I am trying to write a grammar that will recognize <<word>>
as a special token but treat <word>
as just a regular literal.
Here is my grammar:
grammar test;
doc: item+ ;
item: func | atom ;
func: '<<' WORD '>>' ;
atom: PUNCT+ #punctAtom
| NEWLINE+ #newlineAtom
| WORD #wordAtom
;
WS : [ \t] -> skip ;
NEWLINE : [\n\r]+ ;
PUNCT : [.,?!]+ ;
WORD : CHAR+ ;
fragment CHAR : (LETTER | DIGIT | SYMB | PUNCT) ;
fragment LETTER : [a-zA-Z] ;
fragment DIGIT : [0-9] ;
fragment SYMB : ~[a-zA-Z0-9.,?! |{}\n\r\t] ;
So something like <<word>>
will be matched by two rules, both func
and atom
. I want it to be recognized as a func
, so I put the func
rule first.
When I test my grammar with <word>
it treats it as an atom
, as expected. However when I test my grammar and give it <<word>>
it treats it as an atom
as well.
Is there something I'm missing?
PS - I have separated atom
into PUNCT
, NEWLINE
, and WORD
and given them labels #punctAtom
, #newlineAtom
, and #wordAtom
because I want to treat each of those differently when I traverse the parse tree. Also, a WORD
can contain PUNCT
because, for instance, someone can write "Hello," and I want to treat that as a single word (for simplicity later on).
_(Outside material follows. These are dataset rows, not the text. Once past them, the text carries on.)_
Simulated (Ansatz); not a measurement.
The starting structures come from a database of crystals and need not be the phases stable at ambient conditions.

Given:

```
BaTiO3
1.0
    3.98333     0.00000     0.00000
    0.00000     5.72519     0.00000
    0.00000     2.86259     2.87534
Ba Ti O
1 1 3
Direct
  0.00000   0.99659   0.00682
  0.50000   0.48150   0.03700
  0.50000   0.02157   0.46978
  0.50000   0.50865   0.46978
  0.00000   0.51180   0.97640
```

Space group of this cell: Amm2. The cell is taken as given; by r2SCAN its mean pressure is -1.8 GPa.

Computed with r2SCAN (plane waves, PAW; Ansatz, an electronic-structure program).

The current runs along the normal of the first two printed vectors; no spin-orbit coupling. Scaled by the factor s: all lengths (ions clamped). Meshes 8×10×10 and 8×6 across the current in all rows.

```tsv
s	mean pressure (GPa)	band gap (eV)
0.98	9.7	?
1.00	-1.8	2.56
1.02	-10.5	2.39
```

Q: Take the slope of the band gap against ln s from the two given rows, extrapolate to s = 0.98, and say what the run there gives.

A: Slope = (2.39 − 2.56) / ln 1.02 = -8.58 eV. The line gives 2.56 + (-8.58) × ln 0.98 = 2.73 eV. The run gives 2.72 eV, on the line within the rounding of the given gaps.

PPS - One thing I've tried is I've included <
and >
in the last rule, which is a list of symbols that I'm "disallowing" to exist inside a WORD
. This solves one problem, in that <<word>>
is now recognized as a func
, but it creates a new problem because <word>
is no longer accepted as an atom
.